So having this hardware in your phone means that, for example, face recognition can run faster, and scene analysis during video recording takes less battery.

But the neural network inference speed is rarely the issue that requires both running models on servers and collecting user data. In your case of speech recognition, the problem is that training state of the art models requires 10s of thousands of hours of speech data. A recent Amazon paper actually used a million hours. For language models you need even more. Modern phones actually can perform speech recognition locally (put your phone in airplane mode, dictation still works) but it's using models trained using data from users that did talk to the server.
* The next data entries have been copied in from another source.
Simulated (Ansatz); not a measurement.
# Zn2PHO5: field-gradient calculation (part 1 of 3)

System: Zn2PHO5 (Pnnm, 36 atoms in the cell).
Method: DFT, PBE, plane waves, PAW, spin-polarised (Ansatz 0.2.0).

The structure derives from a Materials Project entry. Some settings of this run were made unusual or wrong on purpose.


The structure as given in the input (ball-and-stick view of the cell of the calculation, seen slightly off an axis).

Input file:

vbezhenar · on May 27, 2019

What I always wonder is that AI requires data to learn from. When Google sends everything to their servers, they have that data from all over the world. So they can build better AI. If their competitors implement privacy-respecting solutions, they are doomed to be behind Google, because they don't have data to learn their AI. My personal anecdote: my speaking English is quite bad and Apple Siri does not understand me well. But Google Assistant does wonders, it's fascinating how well its speech recognition works.

I have a feeling that AI technology is inherently anti-privacy.

shpx · on May 27, 2019

Gboard (Google's keyboard on Android) has had voice recognition without the cloud for three months now, no extra work from ARM needed.

https://techcrunch.com/2019/03/12/googles-new-voice-recognit...

Looks like they're not uploading clips to themselves either, at least it doesn't show up in https://myactivity.google.com

They still store audio when you use Ok Google though.

freyr · on May 27, 2019

Google is rolling out on-device voice recognition too. They’ve integrated it into Gboard:

https://ai.googleblog.com/2019/03/an-all-neural-on-device-sp...

fpgaminer · on May 27, 2019

> Saw a system at Makerfaire that does voice recognition without the cloud (MOVI) and I keep thinking having non-privacy-invading computers you could talk to would be a useful thing. Perhaps ARM will make that possible.

Yes, powerful ARM embedded platforms are making this more and more possible and I'm at least excited about it.

Not only that, speech recognition and speech synthesis technologies are getting more efficient by the month. There was a paper just this past week (https://arxiv.org/pdf/1905.09263.pdf) which demonstrates speech synthesis with an order of magnitude faster performance. Advances like those make it easier to cram these technologies on local IoT platforms.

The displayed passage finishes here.